Chikamatsu Monzaemon

If it' human nature to try to define the unfamiliar in familiar terms, perhaps it was inevitable that Chikamatsu Monzaemon, Japan's most revered dramatist, would be labeled by the West as the "Japanese Shakespeare." While of course there will never be another Shakespeare, this assessment is not entirely wide of the mark.

Chikamatsu was born Sugimori Nobumori in 1653, in the province of Echizen (modern-day Fukui Prefecture.) His father, a samurai, gave up his feudal responsibilities in the late 1660s and moved the family to Kyoto. Chikamatsu may have had his first brush with the theater while serving in a nobleman's house as a teenager; probably he met a patron of joruri (puppet theater).

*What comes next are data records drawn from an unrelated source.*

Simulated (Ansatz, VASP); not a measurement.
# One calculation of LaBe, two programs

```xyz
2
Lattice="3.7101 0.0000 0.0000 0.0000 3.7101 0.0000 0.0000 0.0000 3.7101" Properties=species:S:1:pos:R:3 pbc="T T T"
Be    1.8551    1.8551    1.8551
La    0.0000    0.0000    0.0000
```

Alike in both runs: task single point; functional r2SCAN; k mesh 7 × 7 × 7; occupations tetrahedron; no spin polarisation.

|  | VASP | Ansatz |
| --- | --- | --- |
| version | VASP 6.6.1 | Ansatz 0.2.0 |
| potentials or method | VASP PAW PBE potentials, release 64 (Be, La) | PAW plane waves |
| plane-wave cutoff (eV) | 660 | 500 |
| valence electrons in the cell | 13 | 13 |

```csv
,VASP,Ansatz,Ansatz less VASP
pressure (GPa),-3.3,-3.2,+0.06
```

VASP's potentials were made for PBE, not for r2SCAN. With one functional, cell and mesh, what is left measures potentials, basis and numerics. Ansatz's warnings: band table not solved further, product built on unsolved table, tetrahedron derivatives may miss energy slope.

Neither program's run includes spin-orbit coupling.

In 1683 he completed his first known play, Yotsugi Soga ("The Soga Heir"), for joruri. It was highly acclaimed, and his 1686 play Shusse Kagekiyo ("Kagekiyo Victorious") attracted even more attention for its originality, breaking the predictable formulas that then dominated joruri.

A fair portion of Chikamatsu's writing was for kabuki, most of it for Sakata Toujuuro, a top actor of the time. In fact, between 1695 and 1705, Chikamatsu primarily wrote for kabuki. Still, his biggest hits seem to have been puppet plays, such as Sonezaki Shinju ("The Love Suicides at Sonezaki"), a ripped-from-the-headlines story appearing just two weeks after an actual double suicide in 1703. This was one of many "domestic plays" he wrote, dramatizing actual current events.

In 1705, for reasons unknown, Chikamatsu turned his energies exclusively to writing puppet plays. He moved to Osaka, the center of the joruri world, and became staff playwright at the Takemotoza. While Shakespeare probably never considered writing for puppets, it is notable that, like the bard, Chikamatsu did often write historical plays. Kokusenya Kassen ("The Battles of Co Xin Ga"), for example, is loosely based on the adventures of a Chinese-Japanese who attempted to restore China's Ming Dynasty.

The comparison to Shakespeare is fitting in terms of the quality of Chikamatsu's prose. Japan scholar Donald Keene writes that, considering Chikamatsu wrote each play within a few weeks, "we can only marvel that he could produce such astonishing textures of language" in such a short time.

While these topical plays attracted contemporary audiences in droves, they tended to lose their appeal as the events depicted faded into history. After his death in 1725, several developments in joruri, including the introduction of the three-puppeteer puppet, caused Chikamatsu's plays to be largely set aside. The domestic plays are now partially lost, mostly surviving only when adopted in part by others. Some of the history plays remain popular and are still presented on the stage intact, though often as kabuki rather than joruri (a.k.a. bunraku). Ultimately, though, like Shakespeare, Chikamatsu has become known as a great playwright of the distant past whose work is difficult for many to understand today.